Polynesian Power in the NFL

Polynesian Power in the NFL

“If we as Polynesians are going to raise our stakes in this world we need to realize we are all cousins,” says Salave’a. “We have to support each other."

For over a thousand years the South Pacific islands of Samoa and Tonga have had a unique enmity toward each other that stems from centuries of past conflict. Although the islands themselves have been at peace for hundreds of years, this rivalry continues on the islands and in America with street brawls and fisticuffs whenever these culturally connected people see each other. At this year’s Super Bowl XLVII, these old rivalries play out on a world stage as two Samoans on the San Francisco 49ers face off with two Tongans on the Baltimore Ravens.

The National Football League is a sort of modern cultural phenomenon among those with South Pacific heritage, particularly on the islands of Samoa and Tonga. There, American football has been embraced by the cultures to such an extent that Polynesians overachieve in the NFL with an unbelievably high percentage of players compared with their population base. This has created a NFL fan base that practically includes every man, woman and child of Polynesian descent.

So it is no surprise that a Super Bowl featuring two Tongans on the Baltimore Ravens (Ma’ake Kemoeatu and Haloti Ngata) and two Samoans on the San Francisco 49ers (Mike lupati and Isaac Sopoaga) has caused a lot attention and excitement among the two cultures. For some, this attention is also an opportunity to try and mend some of the wounds of the conflict, as well.

“This is how the rivalry between Samoans and Tongans should play out, with healthy competition in sports, not with fists,” says Willie Salave’a, an American NFL merchandiser who is ¾ Samoan and ¼ Tongan. Salave’a has seen tempers flare too often when Samoans meet Tongans and thinks the examples of sportsmanship and honor displayed by Polynesian NFL players is something to be promoted.

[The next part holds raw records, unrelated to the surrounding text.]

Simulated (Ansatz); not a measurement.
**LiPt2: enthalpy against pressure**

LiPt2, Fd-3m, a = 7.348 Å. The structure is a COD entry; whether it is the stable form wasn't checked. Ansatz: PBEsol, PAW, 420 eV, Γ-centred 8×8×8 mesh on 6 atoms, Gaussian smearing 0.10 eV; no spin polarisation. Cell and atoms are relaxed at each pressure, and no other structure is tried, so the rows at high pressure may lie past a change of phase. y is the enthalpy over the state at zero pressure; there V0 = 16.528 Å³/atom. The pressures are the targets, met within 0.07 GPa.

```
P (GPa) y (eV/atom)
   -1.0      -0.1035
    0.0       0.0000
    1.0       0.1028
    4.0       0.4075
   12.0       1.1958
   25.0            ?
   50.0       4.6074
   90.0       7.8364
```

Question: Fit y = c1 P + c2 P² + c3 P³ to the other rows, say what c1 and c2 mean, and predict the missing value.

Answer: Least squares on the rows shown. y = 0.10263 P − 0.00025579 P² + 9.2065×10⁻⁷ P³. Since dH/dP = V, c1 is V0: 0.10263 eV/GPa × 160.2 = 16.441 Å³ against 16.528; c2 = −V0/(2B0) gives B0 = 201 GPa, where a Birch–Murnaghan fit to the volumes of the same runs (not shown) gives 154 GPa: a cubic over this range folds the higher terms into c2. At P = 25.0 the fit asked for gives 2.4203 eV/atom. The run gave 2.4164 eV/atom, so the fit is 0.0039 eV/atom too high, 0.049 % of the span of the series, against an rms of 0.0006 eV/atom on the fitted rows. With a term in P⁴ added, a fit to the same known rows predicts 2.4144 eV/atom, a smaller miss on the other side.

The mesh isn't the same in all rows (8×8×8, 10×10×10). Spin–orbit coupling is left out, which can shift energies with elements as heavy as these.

“I just want people to see how it can be between Samoans and Tongans,” says Salave’a. “There will always be rivalry, but we don’t have to continue with the violence. Ngata and Lupati aren’t going to fight each other with their fists or with clubs; they are going to play football. These men are icons of our cultures and they are setting a new example we should all embrace and follow.”

Indeed, attitudes are slowly changing as people like Polynesian NFL players and Salave’a try and have a positive impact on two cultures in desperate need of unity and a region starving for economic growth. “If we as Polynesians are going to raise our stakes in this world we need to realize we are all cousins,” says Salave’a. “We have to support each other. Nobody else cares if Tongans fights Samoans, so it up to us to change ourselves. The NFL is showing us how.”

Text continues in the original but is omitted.